This carving was found by builders working with two church wardens who were re designing the rooms that join the main body of the church on the south side. This included the chapel we now know as the Broadley chapel and a room behind the De Selby effigies which was built to be the mens' choir changing room . It was somewhere in the walls that the wardens found this lady. Here is their tribute to her, translated from the latin script located above her.
THIS LOVELY EFFIGY OF AN UNKNOWN WOMAN, FAMOUS, AS THE STONE SHOWS, IN LIFE, AND MEMORABLE IN DEATH, BUT WHOSE MEMORY, ALAS! THROUGH THE FAULT NOT OF TIME BUT OF THE TIMES HAS NOW COMPLETELY PERISHED, THROUGH SOME THREE CENTURIES WAS WALLED UP AND SEALED WITH CEMENT, WAS DISCOVERED BY CHANCE DURING REPAIRS TO THE BUILDING AND UNCOVERED AND RESTORED
ANTHONY NORTH SOMERSCALES & BETHUEL BOYES, CHURCHWARDENS
YEAR OF OUR REDEEMER 1821
You can see the memorials to Somerscales in the south choir aisle.
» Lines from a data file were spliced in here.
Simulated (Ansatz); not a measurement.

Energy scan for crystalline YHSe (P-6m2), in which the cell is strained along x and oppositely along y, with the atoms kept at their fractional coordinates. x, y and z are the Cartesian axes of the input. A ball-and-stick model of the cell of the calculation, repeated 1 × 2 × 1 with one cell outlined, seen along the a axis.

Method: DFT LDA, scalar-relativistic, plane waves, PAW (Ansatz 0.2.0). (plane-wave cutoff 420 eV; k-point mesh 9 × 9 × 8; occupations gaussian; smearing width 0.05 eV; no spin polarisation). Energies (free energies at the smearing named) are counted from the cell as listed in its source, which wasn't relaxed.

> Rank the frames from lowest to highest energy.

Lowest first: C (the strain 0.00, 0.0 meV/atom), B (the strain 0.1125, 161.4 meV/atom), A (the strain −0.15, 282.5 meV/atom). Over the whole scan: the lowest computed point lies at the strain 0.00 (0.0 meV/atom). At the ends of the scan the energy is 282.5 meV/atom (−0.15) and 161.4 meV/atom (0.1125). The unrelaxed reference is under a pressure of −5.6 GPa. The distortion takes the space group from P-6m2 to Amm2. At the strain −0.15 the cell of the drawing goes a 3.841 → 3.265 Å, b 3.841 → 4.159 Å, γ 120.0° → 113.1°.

In 1821 a carved figure of a woman was found during building work in the South Transept and Broadley chapel. Her costume shows that she is from around 1450-80. We cannot be sure who she is. The figure would have been on top of a tomb, and probably painted in lifelike colours.
Joan Gregg (1438), Marion Barnard (1458) and Margaret Darras (1481) and Agnes Bedford (d.1459) are known to have left money or property to the church to pay priests to say masses for them and their families after they died. These are called 'chantries'.